Half of travel managers to cut booking Lufthansa because of GDS fee

Half of travel managers to cut booking Lufthansa because of GDS fee

ALEXANDRIA, VA — Lufthansa Group this week implements a 16 euro surcharge for GDS bookings but the move could come back to hit the company.

A poll of Global Business Travel Association (GBTA) Members shows 50% of travel managers who currently include Lufthansa in their travel program as a preferred carrier plan to decrease spending with Lufthansa once this fee takes effect.

Additionally the poll showed 51% of all respondents definitely or probably will not use Lufthansa as a preferred carrier if the Lufthansa Group moves forward with the fee.


As a voice for the business travel industry and the corporate travel buyer, GBTA continues to hold its position that this planned strategy will negatively impact corporate travel programs. It is a direct price increase to managed travel programs with no corresponding benefit. It could also ultimately lead to decreased price transparency if carried out by not only Lufthansa, but other airlines in the industry.

Meanwhile, the airlines of the Lufthansa Group – Austrian Airlines, Brussels Airlines, Lufthansa and SWISS – say they have reached a major milestone in developing new ‘direct connect’ booking channels.

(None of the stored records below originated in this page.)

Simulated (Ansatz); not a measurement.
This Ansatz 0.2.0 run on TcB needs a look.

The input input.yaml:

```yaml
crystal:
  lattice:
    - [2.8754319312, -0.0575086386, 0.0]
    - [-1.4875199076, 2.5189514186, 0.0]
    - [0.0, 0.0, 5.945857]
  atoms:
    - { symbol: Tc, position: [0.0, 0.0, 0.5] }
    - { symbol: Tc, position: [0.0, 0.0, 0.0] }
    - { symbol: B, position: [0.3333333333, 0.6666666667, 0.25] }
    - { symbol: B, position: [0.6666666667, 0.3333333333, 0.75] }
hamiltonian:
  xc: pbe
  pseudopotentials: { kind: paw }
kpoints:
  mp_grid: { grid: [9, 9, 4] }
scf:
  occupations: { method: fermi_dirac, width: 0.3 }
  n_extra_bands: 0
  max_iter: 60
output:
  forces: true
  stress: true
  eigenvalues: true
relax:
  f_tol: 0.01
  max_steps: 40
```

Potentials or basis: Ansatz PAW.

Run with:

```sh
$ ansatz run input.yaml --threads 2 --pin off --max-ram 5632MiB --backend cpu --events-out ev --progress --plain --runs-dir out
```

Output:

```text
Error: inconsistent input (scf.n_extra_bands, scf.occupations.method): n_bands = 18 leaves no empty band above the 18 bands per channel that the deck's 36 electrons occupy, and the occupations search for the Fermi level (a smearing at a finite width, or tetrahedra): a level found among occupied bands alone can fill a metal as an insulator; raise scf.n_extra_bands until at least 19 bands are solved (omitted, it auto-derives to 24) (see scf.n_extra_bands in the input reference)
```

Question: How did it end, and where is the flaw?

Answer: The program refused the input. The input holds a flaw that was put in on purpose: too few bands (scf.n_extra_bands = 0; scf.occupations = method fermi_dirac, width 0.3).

“The market is clearly ready for innovations and developments of this kind,” said Jens Bischof, Member of the Executive Board and Chief Commercial Officer of Lufthansa German Airlines. “Our realignment of our distribution has prompted an intensive exchange of views and experiences within our industry.”

“This process has had its share of controversy, too,” Bischof concedes. “But we are still as convinced as ever that offering advanced and, at the same time, substantially cheaper additional booking channels – that also allow us to better present our products – is in our customers’ best interests. And that’s why we consistently pursue the further development of our distribution channels.”

As planned, the airlines of the Lufthansa Group are now taking a further major step in implementing their new commercial strategy by ensuring that from this week (Sept. 1), the costs of bookings made via global distribution systems (GDSs) “are met more fairly and transparently by the users involved. To this end, a new ‘distribution cost charge’ (DCC) of 16 euros will now be applied to any ticket issued via GDS”.

Customers of the Lufthansa Group can obtain their tickets without having to pay the new DCC by making their bookings via the member airlines’ websites, via an airline service center or at an airport ticket desk. Travel agents may also use the dedicated LHGroup-agent.com online portal as a booking alternative, said the carrier.

Corporate customers can continue to make their bookings at their individually-agreed contractual rates (i.e. with no DCC) via LH.com. Lufthansa has also concluded a new agreement with technology provider Concur, an SAP company, under which Concur will provide the Lufthansa Group’s corporate customer travel management units with special programs for managing these LH.com bookings from next year onwards.

“We want to work together with the travel agents and the global distribution systems to make the sale of air tickets more up-to-date, more inexpensive and more customer-minded,” said Bischof. “And to this end we have swiftly developed a range of IT solutions that will be offered to our customers in the near future.

“The airlines of the Lufthansa Group have been particularly active devising solutions together with key technology partners that will enable them to develop and offer new ‘direct connect’ booking channels. Parallel to this, the airlines are working on providing booking platforms for key-account corporate clients which will give them and their corporate travel agencies direct access to the air travel products of the Lufthansa Group.